Edgar Reyes, 26, turned his dreams into an art project called Sueños. Reyes created the project as a way to highlight the different stories of the Latino immigrant community in the United States and to raise the voice of many young Latino immigrants who are currently chasing their dreams.
“Sueños” has two pieces. A light box that looks like an altar holds pictures of women from different generations: one image of “la Virgen de Guadalupe” and one indigenous figure.
The altar is to honor “my mom who risked her life to better ours and to the rest of the women who put their life at risk to get to this country and are now forgotten,” Reyes told Latino Rebels in an interview.
The idea of the altar is to praise and celebrate the lives of those who have died crossing the U.S-Mexico border.
“When we talk about migration, we talk about a lot of people losing their lives, but we don’t highlight as much the women who get raped, murdered or went missing trying to cross la frontera,” Reyes said.

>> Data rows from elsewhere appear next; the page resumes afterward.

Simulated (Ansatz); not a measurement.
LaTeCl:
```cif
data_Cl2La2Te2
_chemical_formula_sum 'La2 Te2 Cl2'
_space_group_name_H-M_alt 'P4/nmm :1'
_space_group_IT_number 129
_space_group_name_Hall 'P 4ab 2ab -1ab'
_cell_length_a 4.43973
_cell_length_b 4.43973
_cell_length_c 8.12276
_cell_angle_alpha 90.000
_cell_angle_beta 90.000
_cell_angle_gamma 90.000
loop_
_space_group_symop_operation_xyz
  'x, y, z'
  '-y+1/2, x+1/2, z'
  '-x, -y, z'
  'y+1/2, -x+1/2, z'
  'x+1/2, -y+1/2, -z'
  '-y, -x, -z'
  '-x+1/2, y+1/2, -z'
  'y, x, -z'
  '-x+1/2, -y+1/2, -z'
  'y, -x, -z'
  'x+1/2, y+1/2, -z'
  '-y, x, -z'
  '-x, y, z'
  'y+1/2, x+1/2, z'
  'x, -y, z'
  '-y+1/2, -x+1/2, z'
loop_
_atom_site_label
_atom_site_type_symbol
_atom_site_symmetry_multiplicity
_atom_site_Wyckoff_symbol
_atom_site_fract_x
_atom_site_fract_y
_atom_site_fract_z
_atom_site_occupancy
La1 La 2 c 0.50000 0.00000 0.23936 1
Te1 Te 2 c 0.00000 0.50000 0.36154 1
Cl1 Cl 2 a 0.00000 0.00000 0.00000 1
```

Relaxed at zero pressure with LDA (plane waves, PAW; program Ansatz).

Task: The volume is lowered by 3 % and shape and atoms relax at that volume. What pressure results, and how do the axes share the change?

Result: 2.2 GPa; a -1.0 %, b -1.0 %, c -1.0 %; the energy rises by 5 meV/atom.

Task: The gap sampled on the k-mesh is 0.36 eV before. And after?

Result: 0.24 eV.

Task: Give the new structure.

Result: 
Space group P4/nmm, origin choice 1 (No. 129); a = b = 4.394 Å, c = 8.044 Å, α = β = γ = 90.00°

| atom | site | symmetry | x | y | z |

The second piece in “Sueños” is a set of banners with photos of young Latino immigrants from different backgrounds to give “an opposite view of what this administration [Trump’s] is portraying of Latinos highlighting the different spectrums of migration,” Reyes said.
The people featured are young Latinos who came at a young age, had recently arrived or were born in the U.S. but whose parents are immigrants. The idea of these banners is to provide a voice for young Latinos and “let others know they are an important part of the movement,” Reyes added.
These young Latinos are activists and students involved in different immigration rights organizations in Baltimore.
As Latinos are often portrayed as the struggling minority community, “Sueños” has provided a space for these young activists to “represent us in a different way and show others that we made it,” said Julia Avilés-Zavala, one of the young women featured in the art project.
Reyes’ inspiration comes from his own experience as an undocumented student. He left Guadalajara with his family when he was five years old. He arrived first to Los Angeles and later moved to Baltimore.
After being involved with immigrant rights organization CASA for four years, Reyes became a high school teacher. Art has been the avenue for him to contribute to the immigrant rights movement. Through his photos, he wants to represent Latinos in a different way and to inspire the community to speak up.
“I tell my students to dream big and that the world is yours. When I dream, I don’t dream of borders or barriers,” Reyes said.
The two-piece art project was featured at Light City, an international art festival in Baltimore last April. Reyes is currently working with other organizations to get more funds to show his art in other areas of the country.
“I am creating artwork for the movement,” Reyes added.
“Sueños” Is not the only project Reyes has worked on. Jóvenes Guerreros is a photography journal featuring different people to emphasize who “we have in our communities and what we find beautiful about our neighbors, neighborhoods, our families, our languages, and our cultures,” Reyes said.
Reyes is now part of a project called “Borderless” with CASA. This is a mobile studio that holds arts-based workshops with local artists and the community to promote social change.
The next exhibition of Sueños will be at El Paso, Texas, at the end of August as a demonstration against the SB 4 “show me your papers” Texas law.